The computational cost of performing these calculations has to date been relatively high, impeding many important applications of these approaches. In Chapter 2 we present a correlated sampling methodology for AFQMC which relies on error cancellation to dramatically accelerate the calculation of energy differences of relevance to chemical transformations. In particular, we show that our correlated sampling-based ph-AFQMC approach is capable of calculating redox properties, deprotonation free energies, and hydrogen abstraction energies in an efficient manner without sacrificing accuracy. We validate the computational protocol by calculating the ionization potentials and electron affinities of the atoms contained in the G2 test set and then proceed to utilize a composite method, which treats fixed-geometry processes with correlated sampling-based AFQMC and relaxation energies via MP2, to compute the ionization potential, deprotonation free energy, and the O-H bond dissociation energy of methanol, all to within chemical accuracy. We show that the efficiency of correlated sampling relative to uncorrelated calculations increases with system and basis set size and that correlated sampling greatly reduces the required number of random walkers to achieve a target statistical error. This translates to reductions in wall-times by factors of 55, 25, and 24 for the ionization potential of the K atom, the deprotonation of methanol, and hydrogen abstraction from the O-H bond of methanol, respectively.
In Chapter 3 we present an implementation of ph-AFQMC utilizing graphical processing units (GPUs). The AFQMC method is recast in terms of matrix operations which are spread across thousands of processing cores and are executed in batches using custom Compute Unified Device Architecture kernels and the hardware-optimized cuBLAS matrix library. Algorithmic advances include a batched Sherman-Morrison-Woodbury algorithm to quickly update matrix determinants and inverses, density-fitting of the two-electron integrals, an energy algorithm involving a high-dimensional precomputed tensor, and the use of single-precision floating point arithmetic. These strategies result in dramatic reductions in wall-times for both single- and multi-determinant trial wavefunctions. For typical calculations we find speed-ups of roughly two orders of magnitude using just a single GPU card. Furthermore, we achieve near-unity parallel efficiency using 8 GPU cards on a single node, and can reach moderate system sizes via a local memory-slicing approach. We illustrate the robustness of our implementation on hydrogen chains of increasing length, and through the calculation of all-electron ionization potentials of the first-row transition metal atoms. We compare long imaginary-time calculations utilizing a population control algorithm with our previously published correlated sampling approach, and show that the latter improves not only the efficiency but also the accuracy of the computed ionization potentials. Taken together, the GPU implementation combined with correlated sampling provides a compelling computational method that will broaden the application of ph-AFQMC to the description of realistic correlated electronic systems.

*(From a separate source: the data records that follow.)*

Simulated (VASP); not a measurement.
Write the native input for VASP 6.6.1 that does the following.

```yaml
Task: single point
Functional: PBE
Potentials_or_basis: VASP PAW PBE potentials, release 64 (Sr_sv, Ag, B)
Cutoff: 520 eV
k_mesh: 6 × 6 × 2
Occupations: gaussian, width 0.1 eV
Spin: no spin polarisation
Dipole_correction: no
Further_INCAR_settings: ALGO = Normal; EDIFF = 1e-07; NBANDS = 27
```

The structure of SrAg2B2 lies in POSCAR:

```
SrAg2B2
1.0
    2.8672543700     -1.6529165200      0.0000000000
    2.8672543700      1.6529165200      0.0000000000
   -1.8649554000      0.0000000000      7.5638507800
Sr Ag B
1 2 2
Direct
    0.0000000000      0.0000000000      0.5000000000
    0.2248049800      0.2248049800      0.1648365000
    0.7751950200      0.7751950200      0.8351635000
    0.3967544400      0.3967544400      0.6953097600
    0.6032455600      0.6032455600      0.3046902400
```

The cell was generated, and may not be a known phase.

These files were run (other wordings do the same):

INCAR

In Chapter 4 the bond dissociation energies of a set of 44 3d transition metal-containing diatomics are computed with ph-AFQMC utilizing the correlated sampling technique. We investigate molecules with H, N, O, F, Cl, and S ligands, including those in the 3dMLBE20 database first compiled by Truhlar and co-workers with calculated and experimental values that have since been revised by various groups. In order to make a direct comparison of the accuracy of our ph-AFQMC calculations with previously published results from 10 DFT functionals, CCSD(T), and icMR-CCSD(T), we establish an objective selection protocol which utilizes the most recent experimental results except for a few cases with well-specified discrepancies. With the remaining set of 41 molecules, we find that ph-AFQMC gives robust agreement with experiment superior to that of all other methods, with a mean absolute error (MAE) of 1.4(4) kcal/mol and maximum error of 3(3) kcal/mol (parenthesis account for reported experimental uncertainties and the statistical errors of our ph-AFQMC calculations). In comparison, CCSD(T) and B97, the best performing DFT functional considered here, have MAEs of 2.8 and 3.7 kcal/mol, respectively, and maximum errors in excess of 17 kcal/mol (for the CoS diatomic). While a larger and more diverse data set would be required to demonstrate that ph-AFQMC is truly a benchmark method for transition metal systems, our results indicate that the method has tremendous potential, exhibiting unprecedented consistency and accuracy compared to other approximate quantum chemical approaches.
The energy gap between the lowest-lying singlet and triplet states is an important quantity in chemical photocatalysis, with relevant applications ranging from triplet fusion in optical upconversion to the design of organic light-emitting devices. The ab initio prediction of singlet-triplet (ST) gaps is challenging due to the potentially biradical nature of the involved states, combined with the potentially large size of relevant molecules. In Chapter 5, we show that ph-AFQMC can accurately predict ST gaps for chemical systems with singlet states of highly biradical nature, including a set of 13 small molecules and the ortho-, meta-, and para- isomers of benzyne. With respect to gas-phase experiments, ph-AFQMC using CASSCF trial wavefunctions achieves a mean averaged error of ~1 kcal/mol. Furthermore, we find that in the context of a spin-projection technique, ph-AFQMC using unrestricted single-determinant trial wavefunctions, which can be readily obtained for even very large systems, produces equivalently high accuracy. We proceed to show that this scalable methodology is capable of yielding accurate ST gaps for all linear polyacenes for which experimental measurements exist, i.e. naphthalene, anthracene, tetracene, and pentacene. Our results suggest a protocol for selecting either unrestricted Hartree-Fock or Kohn-Sham orbitals for the single-determinant trial wavefunction, based on the extent of spin-contamination. These findings provide a reliable computational tool with which to investigate specific photochemical processes involving large molecules that may have substantial biradical character. We compute the ST gaps for a set of anthracene derivatives which are potential triplet-triplet annihilators for optical upconversion, and compare our ph-AFQMC predictions with those from DFT and CCSD(T) methods.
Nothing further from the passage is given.